However, Dame Athene Donald, professor of experimental physics and the master of Churchill College, Cambridge, said teachers themselves were not to blame.

“We have to actively counter what we might have been brought up to believe,” Professor Donald told TES. “If you look at the television, if you look at the marketing of toys, they all reinforce standardised ideas, and it’s very difficult to counter that.

“Primary teachers aren’t necessarily recognising the traps that they’re falling into. If you’re stressed and trying to prepare a lesson plan, probably the last thing you’re thinking about is: am I stereotyping?”

She cites an example of an exercise given to an 8-year-old girl, in which she was asked: “Think of a scientist. Does he have a family?”

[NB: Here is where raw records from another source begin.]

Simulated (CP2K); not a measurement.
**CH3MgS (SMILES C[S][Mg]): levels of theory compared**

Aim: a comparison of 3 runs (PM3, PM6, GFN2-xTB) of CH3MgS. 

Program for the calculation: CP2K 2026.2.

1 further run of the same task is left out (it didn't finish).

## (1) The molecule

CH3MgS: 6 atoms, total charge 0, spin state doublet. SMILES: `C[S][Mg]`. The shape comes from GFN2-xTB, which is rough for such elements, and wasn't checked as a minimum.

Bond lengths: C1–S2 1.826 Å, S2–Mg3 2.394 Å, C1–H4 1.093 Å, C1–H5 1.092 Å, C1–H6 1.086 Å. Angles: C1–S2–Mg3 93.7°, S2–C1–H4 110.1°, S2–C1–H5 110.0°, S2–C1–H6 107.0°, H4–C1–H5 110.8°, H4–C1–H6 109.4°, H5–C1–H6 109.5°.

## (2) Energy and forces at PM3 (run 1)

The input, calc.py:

“You’ve lost the battle before you’ve even begun with something like that,” Professor Donald said. “You have to work on it: ‘I mustn’t use the male pronoun.’”

Speaking before her inaugural address as president of the British Science Association, to be delivered in Bradford next week, Professor Donald has also called for girls to be given Lego or Meccano toys to play with, rather than Barbie dolls.

“Having a scientist Barbie would be helpful,” she said. “But that’s only part of it. Scientist Barbie is still a passive kind of thing. Future engineers probably want to take things to pieces and put them back together again.

“Toys should be made available to everyone to pick and choose what suits them. We could also have Ken the nurse.”

In addition, she believes it should be compulsory for all teachers to have studied maths or science after the age of 16.

“It’s very clear that there are extraordinarily low numbers of primary school teachers with maths qualifications,” she said.  

“I’d like to see a virtuous circle, where everyone is exposed to more science and maths of a useful kind. It’s not calculus; it’s functional number skills. If you don’t have that confidence, how can you enthuse children about something like electricity?”